Gordon Brown finally won a formal one-to-one meeting with Barack Obama yesterday as the two leaders sought to squash media speculation that the Anglo-American relationship was special no more.
They joked that they were "seeing more of each other than our wives" during a 30-minute meeting in a side room at the G20 leaders' summit in Pittsburgh.
The Prime Minister could not conceal his irritation at the way the British press had reported that he had been "snubbed" after five requests for a formal session with the US President during Mr Brown's four-day visit to America were rebuffed. "I have been meeting the President all week and I am not going to get into this game," Mr Brown said. "I have met the President again today to talk about a number of big issues. We have talked about Iran, we have talked about Afghanistan for the third time this week and we have talked about the global economic crisis."

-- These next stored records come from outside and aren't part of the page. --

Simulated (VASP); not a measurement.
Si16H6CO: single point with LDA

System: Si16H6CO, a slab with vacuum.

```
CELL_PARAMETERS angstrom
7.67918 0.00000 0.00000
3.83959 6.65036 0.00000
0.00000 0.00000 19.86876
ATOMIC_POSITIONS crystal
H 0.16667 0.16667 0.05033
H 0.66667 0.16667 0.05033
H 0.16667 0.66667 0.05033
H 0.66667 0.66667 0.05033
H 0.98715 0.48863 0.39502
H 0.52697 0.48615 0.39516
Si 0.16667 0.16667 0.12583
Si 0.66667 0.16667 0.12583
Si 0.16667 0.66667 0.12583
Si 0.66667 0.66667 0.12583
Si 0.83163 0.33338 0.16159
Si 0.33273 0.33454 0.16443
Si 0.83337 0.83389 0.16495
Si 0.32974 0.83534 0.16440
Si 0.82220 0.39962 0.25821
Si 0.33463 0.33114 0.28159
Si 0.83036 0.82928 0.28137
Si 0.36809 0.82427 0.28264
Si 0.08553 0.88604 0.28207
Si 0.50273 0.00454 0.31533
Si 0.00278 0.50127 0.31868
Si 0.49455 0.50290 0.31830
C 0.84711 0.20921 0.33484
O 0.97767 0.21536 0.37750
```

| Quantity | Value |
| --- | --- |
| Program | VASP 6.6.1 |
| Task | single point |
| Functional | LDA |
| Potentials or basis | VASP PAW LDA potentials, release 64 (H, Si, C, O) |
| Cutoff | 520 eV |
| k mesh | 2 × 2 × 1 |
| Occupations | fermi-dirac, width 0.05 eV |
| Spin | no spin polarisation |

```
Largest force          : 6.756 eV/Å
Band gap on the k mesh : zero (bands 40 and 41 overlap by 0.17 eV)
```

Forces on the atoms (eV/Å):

He pointedly told British journalists they should focus on such "big issues", saying their counterparts in other countries were doing so.
The White House was bemused by what the travelling British press dubbed the "Snubgate" affair. It seems that the Obama administration did not intend to cause any offence to Mr Brown, who appeared to become an accidental casualty of the new regime and culture at the White House. Washington's determination to reach out to all parts of the world has made it less acutely aware of what Mr Brown regards as the British media's "obsession" with the much-vaunted "special relationship".
Yesterday Mr Obama went out of his way to prove that Mr Brown remains a valued ally. He put his arm round the Prime Minister's shoulder as they left the stage after holding a joint press conference on Iran with Nicolas Sarkozy, the French President.
Then the White House and Downing Street issued a joint statement emphasising the two leaders' agreement on Afghanistan, Iran and the economy.
British officials said that informal meetings were commonplace at international summits. But some observers have noted that Mr Brown appeared desperate to secure the traditional formal session normally given to a British Prime Minister on a US visit.